Nut Wizard


Rolling picker upper

There are few chores I remember from my years growing up on my family’s Missouri farm more thankless, backbreaking, low paying and messier than picking up black walnuts. Our yards had numerous walnut trees, which every autumn produced as many walnuts as there were large whirring cicadas in their giant canopies. Picking them up, however, wasn’t just done for the pocket change my brother and I earned as much as it was necessary to get them off the ground and out of the lawnmower’s path. As walnuts lay in the grass their soft pulpy shells quickly turn mushy and black, oozing a dark staining juice that makes them unpleasant to handle.

Enter the most effective tool I’ve come across in a long time, the Nut Wizard. My brother discovered this tool on the Internet and brought one over to our farm during a recent family reunion, amazing everyone with its utility. So simple and elegant, the Nut Wizard is a wire basket reminiscent of an egg whisk, attached to rotating hubs on either end with a long wooden pole handle. You roll the wire basket around on the ground and walnuts or other similarly sized objects just pop right into it. When it’s full, you simply lower the wire basket onto a heavy wire spreader (included) that clips onto the top of any five-gallon bucket and, voila, the gathered contents are quickly dumped!

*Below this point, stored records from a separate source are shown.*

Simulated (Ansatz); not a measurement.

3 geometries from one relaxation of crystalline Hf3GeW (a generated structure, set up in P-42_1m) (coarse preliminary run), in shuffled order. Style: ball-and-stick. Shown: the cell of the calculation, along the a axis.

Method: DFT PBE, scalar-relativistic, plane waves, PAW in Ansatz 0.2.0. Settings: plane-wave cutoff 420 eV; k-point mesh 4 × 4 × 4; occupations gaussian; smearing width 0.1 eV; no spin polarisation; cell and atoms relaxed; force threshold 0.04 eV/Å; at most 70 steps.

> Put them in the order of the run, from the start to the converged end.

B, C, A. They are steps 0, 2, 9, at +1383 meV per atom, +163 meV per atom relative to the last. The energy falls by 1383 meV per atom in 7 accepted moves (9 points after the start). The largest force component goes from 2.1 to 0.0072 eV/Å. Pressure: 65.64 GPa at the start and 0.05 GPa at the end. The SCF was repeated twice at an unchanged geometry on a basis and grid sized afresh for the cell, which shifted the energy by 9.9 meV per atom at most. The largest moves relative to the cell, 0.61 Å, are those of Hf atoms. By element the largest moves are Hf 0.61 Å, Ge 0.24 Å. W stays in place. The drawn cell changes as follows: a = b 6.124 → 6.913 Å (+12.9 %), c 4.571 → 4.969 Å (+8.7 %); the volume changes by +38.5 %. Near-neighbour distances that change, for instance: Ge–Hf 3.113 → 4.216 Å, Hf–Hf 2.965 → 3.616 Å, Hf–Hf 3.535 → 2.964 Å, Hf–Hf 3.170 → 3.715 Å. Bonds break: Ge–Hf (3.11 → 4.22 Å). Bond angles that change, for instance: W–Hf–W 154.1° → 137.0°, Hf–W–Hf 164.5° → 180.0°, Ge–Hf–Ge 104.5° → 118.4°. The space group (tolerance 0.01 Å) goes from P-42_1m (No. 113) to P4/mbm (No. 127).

I was impressed that it succeeds in picking up walnuts that have embedded themselves deep in the grass, as well as those that have lost their outer soft shell. Gooey walnuts are picked right up, and sometimes if the outer shells are really rotten, the messy parts get left behind and the rotating basket picks up just the more woody inner shell. By far the most impressive feat of the Nut Wizard is how it can get kids arguing over who gets to push it around the yard.

This tool is available in three sizes, collectively capable of picking up a wide range of items: acorns, pecans, hickory nuts, chestnuts, marbles, apples, baseballs, tennis balls, golf balls. And there’s also now an even smaller version, the Ammo Wizard, that will pick up spent bullet casings.